2. All outstanding equity interests and promissory notes (if any), with appropriate transfer instruments (where required), owned by or on behalf of each Loan Party have been pledged pursuant to the Security Agreement or the Pledge Agreements.
3. All Uniform Commercial Code financing statements and other appropriate documents and instruments required to perfect the Liens created under the Security Documents have been filed, registered, recorded or delivered.
4. All Mortgages, title insurance policies, appraisals and legal opinions with respect to all Mortgaged Properties have been filed, registered, recorded or delivered as required pursuant to the Credit Agreement and the Security Documents, unless otherwise required upon request and such request was not made.
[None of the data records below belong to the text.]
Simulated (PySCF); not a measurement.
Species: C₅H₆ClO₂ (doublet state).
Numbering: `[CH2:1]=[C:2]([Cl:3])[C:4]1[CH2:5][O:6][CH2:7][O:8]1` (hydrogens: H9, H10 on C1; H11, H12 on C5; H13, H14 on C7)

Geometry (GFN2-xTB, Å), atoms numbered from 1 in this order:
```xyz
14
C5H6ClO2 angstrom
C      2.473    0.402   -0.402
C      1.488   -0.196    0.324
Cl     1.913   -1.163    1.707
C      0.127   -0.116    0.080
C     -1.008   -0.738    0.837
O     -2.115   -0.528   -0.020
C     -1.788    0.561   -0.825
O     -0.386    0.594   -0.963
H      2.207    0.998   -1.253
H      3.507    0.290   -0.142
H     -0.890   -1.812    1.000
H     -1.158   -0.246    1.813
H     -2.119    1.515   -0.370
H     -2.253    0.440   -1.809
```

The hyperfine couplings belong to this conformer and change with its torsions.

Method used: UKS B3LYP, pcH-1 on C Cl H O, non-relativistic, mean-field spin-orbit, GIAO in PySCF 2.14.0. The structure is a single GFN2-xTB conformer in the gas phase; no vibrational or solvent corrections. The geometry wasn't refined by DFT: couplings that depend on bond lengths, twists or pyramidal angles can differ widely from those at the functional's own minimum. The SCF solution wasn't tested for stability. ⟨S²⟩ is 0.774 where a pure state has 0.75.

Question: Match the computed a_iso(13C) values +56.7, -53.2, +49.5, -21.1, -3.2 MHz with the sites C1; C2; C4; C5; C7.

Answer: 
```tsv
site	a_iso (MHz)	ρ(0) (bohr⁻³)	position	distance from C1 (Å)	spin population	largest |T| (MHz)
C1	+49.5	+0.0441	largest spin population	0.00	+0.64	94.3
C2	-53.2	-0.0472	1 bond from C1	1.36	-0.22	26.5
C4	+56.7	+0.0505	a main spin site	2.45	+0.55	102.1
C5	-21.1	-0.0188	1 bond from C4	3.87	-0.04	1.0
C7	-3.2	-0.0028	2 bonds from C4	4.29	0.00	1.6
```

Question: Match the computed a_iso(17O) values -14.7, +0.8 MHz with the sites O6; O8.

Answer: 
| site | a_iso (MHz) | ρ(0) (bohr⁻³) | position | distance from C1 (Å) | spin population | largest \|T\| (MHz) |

5. All consents and approvals required to be obtained in connection with the execution and delivery of all Security Documents, the performance of the obligations, and the granting of the Liens, thereunder, have been obtained, except for the Nevada Gaming Commission’s approval of the transfer of the Pledge Agreement (Gaming Regulated) with respect to the membership interest in PNK (Reno), LLC from the Existing Agent to the Successor Agent.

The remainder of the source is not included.